Verizon is the first telecommunications company in the world to successfully field-test a passive optical network system known as XG-PON that can transmit data at 10 gigabits per second (Gbps) downstream and 2.4 Gbps upstream, four times as fast as the current top transmission speeds supporting the company's all-fiber FiOS network.
The test, conducted recently in southern Massachusetts, sets the stage for Verizon to meet the emerging customer demand for a wide variety of devices and applications that require a network capable of transmitting large amounts of data at very high speeds. The devices and applications could include unicast HD video streaming, ultra-high-definition video, 3D video, user-generated content distribution, video conferencing, and new high-speed data services for medium- and large-business customers.

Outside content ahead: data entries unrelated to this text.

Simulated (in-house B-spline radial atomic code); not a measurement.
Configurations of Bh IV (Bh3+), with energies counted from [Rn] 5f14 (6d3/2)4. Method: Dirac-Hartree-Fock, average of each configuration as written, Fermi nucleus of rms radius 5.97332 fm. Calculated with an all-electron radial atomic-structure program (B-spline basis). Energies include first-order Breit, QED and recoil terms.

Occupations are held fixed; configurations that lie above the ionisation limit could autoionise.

The XG-PON signal was tested independently on a dedicated passive optical network (PON) as well as overlaid on a fiber providing FiOS service to a customer. The overlay test verified there was no interference between the XG-PON signal and the regular FiOS signal using gigabit passive optical network (GPON) technology and running at 2.5 Gbps downstream and 1.24 Gbps upstream.
Previously, Verizon tested the XG-PON signal in the company's Waltham laboratory.
Until now, ITU standards-based XG-PON technology has been tried only in demonstrations and lab trials. Final technical standards for global design and deployment aren't expected until mid 2010. Verizon, however, is working to test and validate the next generation of fiber-to-the-premises (FTTP) technologies from various vendors to help accelerate standards activities, and to ensure that Verizon maintains its leadership in FTTP development and deployment to meet customers' ever-growing bandwidth and service-quality needs.
"From the earliest stages of the FiOS design, we knew we could repeatedly and progressively leverage the immense capacity of fiber to carry more and more data in support of customer applications," said Mark Wegleitner, senior vice president of technology for Verizon. "Now we're already working on the best way to take the next leap forward in capacity."
Wegleitner noted that in 2004 Verizon launched FiOS service using the broadband passive optical network (BPON) technology, which provided downstream speeds of 622 Mbps per second. Less than three years later, the company successfully introduced the gigabit passive optical network, or GPON technology, at speeds that are four times faster than the broadband passive optical network's downstream rate and eight times faster than its upstream rate.
The XG-PON trial, according to Dr. Vincent O'Byrne, director of technology for Verizon, consisted of a new optical line terminal (OLT) installed in the Verizon central office, generating a 10 Gbps XG-PON signal transmitted over a wavelength, or color of light. Two tests were conducted: One test transmitted the XG-PON signal by itself on a separate PON fiber between the central office and a new optical network terminal (ONT) device at a customer's home. In the other test, the XG-PON stream was merged as a separate wavelength onto an already-operating live fiber running FiOS with GPON at 2.5 Gbps to provide a total downstream flow of 12.5 Gbps. At the customer's house, the XG-PON and GPON signals were received by ONT devices, showing that the network can simultaneously deliver the GPON and XG-PON signals on the same fiber at the two speeds, without any degradation in service.
A "test cart" prepared by technical staff from Verizon's FTTP Architecture and Design Group in Waltham was installed at the FiOS customer's house, and was used to exercise the XG-PON information channel. It transmitted and received data service at the XG-PON rate. On the test cart, the signal was demodulated and the performance of the new technology was measured.
O'Byrne said the test is a technology validation, rather than a product trial, affirming the present XG-PON specification and confirming what has been achieved in Verizon's lab.
"This trial is a first for the industry and sets the stage for Verizon to offer increased speeds on the same network currently being used by our GPON customers," said Brian Whitton, executive director of access and video technologies. "This further validates our strategic choice of fiber-to-the-premises as the best way to build a future-proof network."
The trial was conducted with XG-PON equipment from Huawei, a leader in providing next generation telecommunications networks. Future trials with other suppliers' advanced systems are expected over the coming months.